How higher oil marketers' margins adds to the pain of higher fuel prices

Business
By Macharia Kamau | Jul 17, 2025
A pump attendant fueling a car at a petrol station along koinange street. [Wilberforce Okwiri,Standard]

The Energy and Petroleum Regulatory Authority on Monday increased the margins for oil marketing companies by Sh2.15 per litre, a move that played a part in pushing the retail cost of fuel to the highest since September last year. 

It is the second time in four months that the Authority has increased the margins, which has resulted in an overall increase of Sh5 per litre across the three products whose price is regulated.  This has seen oil marketing companies now make Sh17.39 per litre of super petrol this month from Sh12.39 in February this year. 

Margins for diesel went up to Sh17.31 per litre in July from Sh12.36 in February, while the oil firms now make Sh17.24 per litre of kerosene from Sh12.36 in February.

Epra has been implementing the recommendations of the Cost of Service Study in the Supply of Petroleum Products (Cossop), which recommended increasing margins for oil sector players. The study recommended an increase in the OMC margins by at least Sh7 per litre of petrol, which Epra adopted but said it would implement in phases. 

In the first phase in March, the margins increased to Sh15.24 per litre of super petrol, Sh15.16 per litre of diesel and Sh15.09 per litre of kerosene. In the pricing cycle for July and August, Epra has pushed this up to slightly over Sh17 per litre for three products.
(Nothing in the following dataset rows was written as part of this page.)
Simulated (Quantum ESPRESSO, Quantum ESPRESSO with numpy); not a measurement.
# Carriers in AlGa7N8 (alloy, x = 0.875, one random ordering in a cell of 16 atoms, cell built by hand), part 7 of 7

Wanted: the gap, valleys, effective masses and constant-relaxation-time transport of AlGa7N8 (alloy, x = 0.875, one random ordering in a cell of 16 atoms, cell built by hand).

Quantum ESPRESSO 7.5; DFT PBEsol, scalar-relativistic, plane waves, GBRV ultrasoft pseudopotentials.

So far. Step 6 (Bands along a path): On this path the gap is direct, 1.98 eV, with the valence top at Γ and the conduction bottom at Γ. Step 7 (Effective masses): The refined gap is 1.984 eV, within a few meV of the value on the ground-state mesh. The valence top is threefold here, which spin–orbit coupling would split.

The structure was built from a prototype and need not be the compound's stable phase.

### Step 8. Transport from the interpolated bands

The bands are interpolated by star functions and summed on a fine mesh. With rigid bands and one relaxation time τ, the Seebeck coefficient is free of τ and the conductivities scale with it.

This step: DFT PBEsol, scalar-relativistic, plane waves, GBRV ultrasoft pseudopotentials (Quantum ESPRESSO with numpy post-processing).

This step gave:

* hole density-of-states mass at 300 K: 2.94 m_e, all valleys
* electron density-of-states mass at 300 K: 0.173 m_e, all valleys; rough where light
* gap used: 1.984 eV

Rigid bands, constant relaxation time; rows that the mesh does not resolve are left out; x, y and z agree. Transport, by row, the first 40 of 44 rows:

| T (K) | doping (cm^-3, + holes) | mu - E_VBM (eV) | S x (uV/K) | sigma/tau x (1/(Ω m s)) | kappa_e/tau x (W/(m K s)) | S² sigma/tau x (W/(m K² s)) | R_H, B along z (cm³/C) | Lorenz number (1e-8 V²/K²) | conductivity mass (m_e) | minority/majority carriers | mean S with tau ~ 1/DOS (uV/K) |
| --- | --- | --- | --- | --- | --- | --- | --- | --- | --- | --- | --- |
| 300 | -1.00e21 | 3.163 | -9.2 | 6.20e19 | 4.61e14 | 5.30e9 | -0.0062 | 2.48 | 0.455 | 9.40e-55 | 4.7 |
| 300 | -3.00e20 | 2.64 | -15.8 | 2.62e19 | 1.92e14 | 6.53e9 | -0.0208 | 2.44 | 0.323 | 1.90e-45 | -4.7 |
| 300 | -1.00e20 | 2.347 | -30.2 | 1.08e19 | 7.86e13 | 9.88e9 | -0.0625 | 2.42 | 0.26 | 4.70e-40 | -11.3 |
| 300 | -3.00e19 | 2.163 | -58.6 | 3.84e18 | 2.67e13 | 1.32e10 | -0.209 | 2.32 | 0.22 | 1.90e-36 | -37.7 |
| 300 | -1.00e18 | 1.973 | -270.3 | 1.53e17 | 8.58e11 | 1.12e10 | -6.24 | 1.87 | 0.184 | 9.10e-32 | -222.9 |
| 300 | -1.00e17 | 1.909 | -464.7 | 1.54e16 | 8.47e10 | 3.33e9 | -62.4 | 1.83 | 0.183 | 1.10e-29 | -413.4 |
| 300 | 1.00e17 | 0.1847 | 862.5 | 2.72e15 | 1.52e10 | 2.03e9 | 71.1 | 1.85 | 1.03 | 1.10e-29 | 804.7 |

The final phase will see margins increase to over Sh19 per litre for each of the three products.

The higher OMC margins, together with the withdrawal of the subsidy and higher landed cost, resulted in the cost of super petrol by Sh8.99 a litre. Diesel increased by Sh8.67 while kerosene went up by the largest margin of Sh9.65. 

Super petrol is now retailing at Sh186.31 per litre in Nairobi from Sh177.32 per litre over the pricing cycle to July 14. Diesel is retailing at Sh171.58 per litre from Sh162.91, while kerosene will cost Sh156.58 up from Sh146.93. Fuel prices have generally declined since November 2023, when the price of petrol hit a historical high of Sh217.36 a litre in Nairobi.

Higher pump prices are expected to hit Kenyans hard as the cost of essentials, including transport, food, and manufactured goods, goes up. 

“We are going to have a bit of strain. Inflation is going to go up because petroleum carries all other industries, which means pain among SMEs which rely on transport or diesel engines to power production or get their products to the market,” said Martin Chomba, chairman Petroleum Outlets Association of Kenya.

“The purchasing power among Kenyans will be eroded to an extent.”

The Institute of Economic Affairs (IEA) Kenya has raised concerns about the manner in which Epra raised the margins, querying the level of transparency, but also arguing that the review has been designed to guarantee profits for the oil sector. This is despite the impact that such a move has on the economy, and called for its abandonment. 

“When these margins are adjusted through regulation rather than competition, we need to ask a basic economic question: Are we pricing efficiency, or merely protecting incumbents?” posed IEA economist Fiona Okadia in a report earlier this week.

“When a regulator like EPRA steps in to guarantee a minimum return, regardless of global price swings, taxes, or exchange rate volatility, it signals a shift: from market-based risk to state-backed profit.”

“Such intervention is unjustified, as government policy should be firm-agnostic, focused on ensuring competitive markets and consumer welfare, rather than guaranteeing the survival of any single enterprise even though government claims that they do so in order to prevent oil marketers from exiting the market and causing a supply crisis.”